Michael_Novakhov shared this story from National Review.

By JIM TALENT
February 23, 2020 5:09 PM








JIM TALENT is a former U.S. senator for Missouri and a senior fellow at the Bipartisan Policy Center.
There has been a lot of pearl clutching about Richard Grenell’s appointment as acting director of national intelligence (DNI). Evidently the appointment will be temporary; Grenell is staying as ambassador to Germany, and the White House is not going send his name to the Senate for confirmation as DNI.
It’s reasonable to criticize that arrangement. If Grenell is going to return to his duties in Germany, where he has done an outstanding job, I would prefer that he not be diverted from them now. But apart from that consideration, the appointment strikes me as a good one. Certainly there is no reason for the almost hysterical response that the choice has met in some quarters.
The Directorate of National Intelligence and the DNI position were created in 2005. Its purpose is to assist the president in evaluating the intelligence collected by the 17 agencies that make up what is commonly called the “intelligence community,” or the IC. The DNI doesn’t have budgetary, personnel, or command authority over the community he overlooks; his job is to assess the intelligence that the IC creates, ask tough questions in an attempt to expose weakness or uncertainty, and present the views of the IC to the president in a useful form. If possible, the DNI should mediate differences among the various agencies to create a consensus view, but not to the point of suppressing honest differences of opinion that might affect the president’s decisions.

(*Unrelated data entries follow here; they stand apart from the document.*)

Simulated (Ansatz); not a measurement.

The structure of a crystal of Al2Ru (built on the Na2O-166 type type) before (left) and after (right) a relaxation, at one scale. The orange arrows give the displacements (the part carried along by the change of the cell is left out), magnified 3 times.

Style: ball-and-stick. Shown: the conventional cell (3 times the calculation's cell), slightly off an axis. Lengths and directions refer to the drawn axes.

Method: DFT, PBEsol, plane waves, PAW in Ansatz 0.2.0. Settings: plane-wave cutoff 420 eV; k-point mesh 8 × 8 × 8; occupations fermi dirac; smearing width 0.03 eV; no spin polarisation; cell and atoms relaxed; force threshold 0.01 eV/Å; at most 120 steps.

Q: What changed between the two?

In other words, the DNI is an evaluator, not an operator. Like top political leaders, he consumes rather than produces intelligence. The DNI doesn’t need to know how to run an operation or manage intelligence assets in hostile countries; in fact, he has no formal authority over those collection activities and would encounter immediate and ferocious resistance if he tried to interfere.
The DNI does need good judgment, an understanding of the global context that makes intelligence meaningful, and a good relationship with the president and the leaders of the most important agencies in the IC — chiefly the CIA, the Defense Intelligence Agency, the NSA, and the FBI. The relationship with the president is especially important, because the DNI typically gives the president his daily briefing.
If the president is going to sit with you for an hour every day, or most days, you had better be able to present information in a way he trusts and can use.
For all these reasons, DNIs do not need to be, and often have not been, career intelligence officers. There have been five Senate-confirmed DNIs since the job was created. Only two of them (Admiral Mike McConnell and James Clapper) came from the IC. The first DNI — John Negroponte — was a career diplomat and ambassador who went on to be deputy secretary of state. Another, Admiral Dennis Blair, came out of the Surface Navy and was a former commander of the United States Pacific Command. The latest DNI was Dan Coates, a well-respected Senator who had been a member of the Senate Intelligence Committee.
The point is that DNIs come from a number of different backgrounds. What they have in common is long experience assessing intelligence and the ability to approach intelligence estimates the way presidents must approach them: in the context of broader national-security issues.
Grenell is in the mold of Negroponte. He has years of international experience at both the U.N. and as ambassador to Germany, as well as in private life. In those capacities, he has had ample opportunity to see the strengths and weaknesses of the IC. Grenell’s post in Germany, for example, puts him at the center of a vital intelligence node not just for Europe but for Russia and China as well. There are no doubt a number of IC attachés in the U.S. embassy and consulates in Germany. Technically, they report to Grenell, and while the actual relationship between ambassadors and attachés can vary, I’m certain that Grenell has been an eager, active, and (where necessary) critical consumer of the intelligence he receives, which is exactly as it should be.
I worked with Grenell on the Romney campaign in 2012; he is a clear thinker who adapts quickly to different roles. In addition, Grenell is close to the president, which as I said is a definite advantage; he has the courage of his convictions, which is always desirable; and he is willing to probe and question inertial bureaucratic assumptions, which for the DNI is a necessity.
Again, my main concern is whether Grenell will have enough time to have a real impact as DNI. Typically, acting DNIs have come from inside the intelligence community; everyone knows that they will return to their old job and will still be a presence in the IC. Grenell, on the other hand, will be leaving the IC and returning to the diplomatic world. The tendency will be for the IC to cut him out of the loop, given that its members resent the DNI at the best of times. But the president can help a lot if he makes clear to the other major players that they have to take Grenell seriously even though he will be there for only a relatively short while.
I well remember the legislation that created the DNI 15 years ago. The concern at the time was whether the new office would add real value or simply be another bureaucratic layer within the IC that presidents have to penetrate. The CIA, which had institutional reasons for not wanting a DNI, lobbied (though not openly — it is the CIA, after all) against the legislation on that basis. I eventually decided to vote to create the DNI, but it was a close question for me and many others in Congress.
The concerns are still relevant today. I hope Grenell at least has enough time on the job to formulate an opinion on such concerns. If he does, he will be in a good position, perhaps in a second Trump administration, to suggest changes that will make the DNI and the IC more effective. That would be yet another service that Grenell could perform for his country.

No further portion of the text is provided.